In accordance with an aspect of the disclosed concept, a shunt tab
assembly is provided for an electrical switching apparatus. The
electrical switching apparatus includes a housing, separable
contacts enclosed by the housing, an operating mechanism for
opening and closing the separable contacts, and a number of shunts.
The operating mechanism includes a trip unit. The shunt tab
assembly comprises: a shunt tab structured to be electrically
connected to the shunts; a biasing element structured to bias the
shunt tab toward a predetermined position with respect to the
housing; and a fastener structured to mechanically couple and
electrically connect the trip unit to the shunt tab.
The biasing element may be a leaf spring. The leaf spring may be
structured to cooperate with the housing of the electrical
switching apparatus to bias the shunt tab toward the predetermined
position.
The shunt tab may be a single piece electrically conductive member
comprising an exterior, an interior, and a cavity extending from
the exterior to the interior.
The fastener may comprise a mounting bolt and a corresponding nut,
and the nut may be retained within the cavity. The mounting bolt
may extend from the exterior of the shunt tab to the interior of
the shunt tab to engage the nut.
An electrical switching apparatus employing at least one of the
aforementioned shunt tab assemblies is also disclosed.
BRIEF DESCRIPTION OF THE DRAWINGS
A full understanding of the disclosed concept can be gained from
the following description of the preferred embodiments when read in
conjunction with the accompanying drawings in which:
FIG. 1 is a top isometric view of a circuit breaker and shunt tab
assembly therefor, in accordance with an embodiment of the
disclosed concept, with a portion of the circuit breaker housing
shown in hidden line drawing to show internal structures;
FIG. 2 is a bottom isometric view of a portion of the circuit
breaker and shunt tab assembly therefor of FIG. 1;
FIG. 3 is an exploded top isometric view of portions of the circuit
breaker and shunt tab assembly therefor of FIG. 2;
FIG. 4 is an isometric section view taken along line 4-4 of FIG. 3,
and showing the circuit breaker and shunt tab assembly therefor
assembled;
FIG. 5 is an enlarged isometric view of the shunt tab assembly of
FIG. 4;
FIG. 6 is a top isometric view of a portion of the shunt tab
assembly of FIG. 5; and
FIG. 7 is a bottom isometric view of the portion of the shunt tab
assembly of FIG. 6.
DESCRIPTION OF THE PREFERRED EMBODIMENTS
The disclosed concept may take form in various components and
arrangements of components, and in various techniques, methods, or
procedures and arrangements of steps. The referenced drawings are
only for the purpose of illustrated embodiments, and are not to be
construed as limiting the present invention. Various inventive
features are described below that can each be used independently of
one another or in combination with other features.

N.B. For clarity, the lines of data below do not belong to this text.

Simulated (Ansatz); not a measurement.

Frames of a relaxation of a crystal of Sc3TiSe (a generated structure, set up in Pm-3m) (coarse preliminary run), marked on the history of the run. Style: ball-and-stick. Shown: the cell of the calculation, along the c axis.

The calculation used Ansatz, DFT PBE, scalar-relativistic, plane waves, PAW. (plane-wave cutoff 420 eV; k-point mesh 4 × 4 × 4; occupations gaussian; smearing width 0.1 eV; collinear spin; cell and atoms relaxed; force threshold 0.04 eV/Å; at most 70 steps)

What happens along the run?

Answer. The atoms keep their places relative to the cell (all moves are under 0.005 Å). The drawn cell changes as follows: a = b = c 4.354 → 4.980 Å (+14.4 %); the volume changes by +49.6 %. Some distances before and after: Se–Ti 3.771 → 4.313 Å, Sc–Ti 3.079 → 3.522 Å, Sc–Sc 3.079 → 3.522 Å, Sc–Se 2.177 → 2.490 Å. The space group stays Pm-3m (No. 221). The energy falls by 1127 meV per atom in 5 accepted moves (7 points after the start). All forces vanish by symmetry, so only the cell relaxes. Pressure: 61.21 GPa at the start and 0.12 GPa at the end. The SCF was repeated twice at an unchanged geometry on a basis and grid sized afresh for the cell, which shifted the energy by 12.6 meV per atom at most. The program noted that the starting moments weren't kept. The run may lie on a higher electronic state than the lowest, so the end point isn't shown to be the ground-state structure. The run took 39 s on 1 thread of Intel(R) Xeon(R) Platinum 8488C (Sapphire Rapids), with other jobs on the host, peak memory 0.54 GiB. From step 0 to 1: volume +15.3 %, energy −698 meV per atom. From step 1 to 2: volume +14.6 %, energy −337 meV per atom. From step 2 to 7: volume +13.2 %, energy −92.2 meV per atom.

Directional phrases used herein, such as, for example, front, back,
top, bottom, upward, downward, and derivatives thereof, relate to
the orientation of the elements shown in the drawings and are not
limiting upon the claims unless expressly recited therein.
As employed herein, the singular form of "a", "an", and "the"
include plural references unless the context clearly dictates
otherwise. Still further, as used herein, the term "number" shall
mean one or an integer greater than one (e.g., a plurality).
As employed herein, the term "coupled" shall mean that two or more
parts are joined together directly or joined through one or more
intermediate parts. Furthermore, as employed herein, the phrases
"directly connected" shall mean that two or more parts are joined
together directly, without any intermediate parts being disposed
therebetween at the point or location of the connection.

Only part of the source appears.